"There is a growing body of research that shows that companies that limit their high-low wage ratios and distribute generous option plans consistently outperform more traditional, inegalitarian firms."
I'd love to know more about this growing body of research.
A basic Google search yields the ten most profitable firms: Gazprom, Exxon Mobil, Industrial & Commercial Bank of China, Royal Dutch Shell,
Chevron, China Construction Bank, Apple, BP, BHP Billiton and Microsoft[1].
I don't get the sense that oil companies and big banks are egalitarian in their approach to employee equity. What am I missing?

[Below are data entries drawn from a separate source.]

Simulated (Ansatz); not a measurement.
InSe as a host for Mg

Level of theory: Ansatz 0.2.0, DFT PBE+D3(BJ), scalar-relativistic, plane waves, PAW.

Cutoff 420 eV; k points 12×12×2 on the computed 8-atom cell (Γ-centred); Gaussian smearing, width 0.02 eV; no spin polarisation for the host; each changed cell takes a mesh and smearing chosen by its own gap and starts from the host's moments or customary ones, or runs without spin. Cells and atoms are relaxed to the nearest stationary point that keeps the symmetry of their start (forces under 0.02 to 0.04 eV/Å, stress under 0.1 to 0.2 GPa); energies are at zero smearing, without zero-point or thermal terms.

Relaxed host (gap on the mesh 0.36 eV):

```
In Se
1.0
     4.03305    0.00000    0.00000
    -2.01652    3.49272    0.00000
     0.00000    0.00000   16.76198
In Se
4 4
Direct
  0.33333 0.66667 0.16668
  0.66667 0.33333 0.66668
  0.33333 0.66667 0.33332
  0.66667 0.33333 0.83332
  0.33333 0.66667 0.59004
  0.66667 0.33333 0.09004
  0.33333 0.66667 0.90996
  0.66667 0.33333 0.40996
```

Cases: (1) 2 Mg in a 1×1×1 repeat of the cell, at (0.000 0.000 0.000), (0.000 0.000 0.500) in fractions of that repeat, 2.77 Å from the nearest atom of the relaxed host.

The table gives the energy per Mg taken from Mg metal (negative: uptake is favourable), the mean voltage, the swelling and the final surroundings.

Both oil companies and big banks compensate their skilled employees very well. It's not hard to make six-figures straight out of an MS as a petroleum engineer or geologist; you can do $200K/year with 5-10 years experience. And banks, of course, are legendary for their comp structures: you could be doing $80K salary + $160K bonus straight out of college and making half a mil or more 5-10 years out.
It's the roughnecks, construction crews, and bank tellers that don't make big money. Of course, those tend to be the numerical majority of employees because they're relatively cheap.
It's the same thing at Google - engineers can get paid $250K/year, but book scanners get paid $10/hour.
Even roughnecks make a fair amount of money in the oil industry. In canada a skilled tradesperson, like a ticketed welder, can easily clear 250k a year. The hours are long, and the work is hard, but it tends to be peicemeal in basis, so you arnt stuck doing it all year long. Also adding to this, as their work is typically all over the map, both living and traveling expenses are typically covered via something like a $100 a day living stipend.
Those are profits in absolute terms. I suspect the author is arguing that relative to the size of the company, wage ratios are important. I would argue he is mistaking consequence for cause. Companies with egalitarian wage ratios can afford (read 'need') equitable wage ratios precisely because of the nature of their business (think software firms with barriers to entry, high margins that are dense with human capital vs a company) vs (a chemicals company, that produces a fungible good and can only compete on price - business is characterized by low margins and a greater proportion of unskilled labor - ie more wage equality would put you out of business)
I'd love to know more about this growing body of research.
A basic Google search yields the ten most profitable firms: Gazprom, Exxon Mobil, Industrial & Commercial Bank of China, Royal Dutch Shell, Chevron, China Construction Bank, Apple, BP, BHP Billiton and Microsoft[1].
I don't get the sense that oil companies and big banks are egalitarian in their approach to employee equity. What am I missing?